Themen des Vortrages „Data Mining and Sports Analytics — Bridging the Gap Between Science and Practice” war die computergestützte Spielanalyse im Spitzensport anhand von Beispielen im Beachvolleyball und der Fußball-Bundesliga. Ebenso wurden wissenschaftstheoretische Fragen der Zusammenarbeit von Sportwissenschaft und Informatik diskutiert.
Abstract:
Performance analysis plays an important role in sports. Observing and analysing tactical behaviour can generate useful information that can be used for managing training processes and developing match strategies. The technological innovations of recent years - in particular, advances in the field of position tracking - present new challenges when it comes to analysing and interpreting this data. These include such questions as how clubs can best exploit the possibilities on offer to analyse game tactics, manage training processes and make better transfer decisions, how media companies can use this information to offer better and more innovative match coverage products and how new scientific insights into the nature of sporting phenomena in general and the factors that influence performance can be gained.

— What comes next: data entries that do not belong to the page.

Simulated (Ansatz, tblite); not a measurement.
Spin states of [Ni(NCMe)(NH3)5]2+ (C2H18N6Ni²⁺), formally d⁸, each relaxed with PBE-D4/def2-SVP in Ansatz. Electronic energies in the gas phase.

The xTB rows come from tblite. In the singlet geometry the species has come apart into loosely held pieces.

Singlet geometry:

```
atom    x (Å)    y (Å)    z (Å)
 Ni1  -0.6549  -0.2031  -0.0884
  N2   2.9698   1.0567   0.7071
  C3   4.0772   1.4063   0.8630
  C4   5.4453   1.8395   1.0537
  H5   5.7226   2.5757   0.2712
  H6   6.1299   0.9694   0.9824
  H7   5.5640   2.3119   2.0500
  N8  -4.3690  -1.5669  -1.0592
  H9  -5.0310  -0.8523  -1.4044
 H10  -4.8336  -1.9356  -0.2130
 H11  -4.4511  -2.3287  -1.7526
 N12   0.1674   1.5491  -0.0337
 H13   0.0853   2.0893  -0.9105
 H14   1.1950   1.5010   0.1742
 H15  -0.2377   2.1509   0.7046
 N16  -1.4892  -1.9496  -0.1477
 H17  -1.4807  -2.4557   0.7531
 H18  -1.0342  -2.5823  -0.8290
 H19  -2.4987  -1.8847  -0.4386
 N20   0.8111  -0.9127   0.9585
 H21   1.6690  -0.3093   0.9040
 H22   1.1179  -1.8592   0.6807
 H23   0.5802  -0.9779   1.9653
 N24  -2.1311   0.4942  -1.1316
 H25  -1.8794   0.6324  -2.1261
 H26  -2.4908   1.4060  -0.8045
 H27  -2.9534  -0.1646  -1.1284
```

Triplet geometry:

There has been increased activity in this area in recent years on the part of both the Competition Information Providers (CIP) and the scientific community. Companies are incorporating advanced methods of analysis into their software tools and an increasing number of publications in the academic sphere are reporting success in detecting tactical structures in raw data. Two phenomena can be observed here: the CIPs tend to be quick to launch products - chiefly in an attempt to gain a business advantage by regularly releasing new products - that lack scientific validation, or for which definition is ambiguous or tenuous. There are, on the other hand, approaches being used in the academic community that seem to support scientific profiling, but that do not reflect the framework within which sport managers, coaches and players are compelled to act. The challenge for the data mining and knowledge engineering community lies in using intelligent algorithms in order to derive complex performance indicators from the raw data that add value when it comes to "real" game analysis.
Against this background the talk firstly gives an overview about performance analysis (PA), proposes a structural model of PA and discusses the related epistemological issues. Secondly, the presentation gives insights into the game observation process and the software tools, that were used by the 2016 German Olympic Teams in beach volleyball to improve their performance during the Games. Thirdly, it presents a project being part of an innovation program in German football Bundesliga, which intended to develop smart performance indicators for professional clubs based on spatiotemporal data. Both examples lead to a discussion what kind of information is needed by sport scientists, coaches, analysts and players from data sciences. Finally, potential cooperation models between the scientific communities of sport science and computer sciences are presented.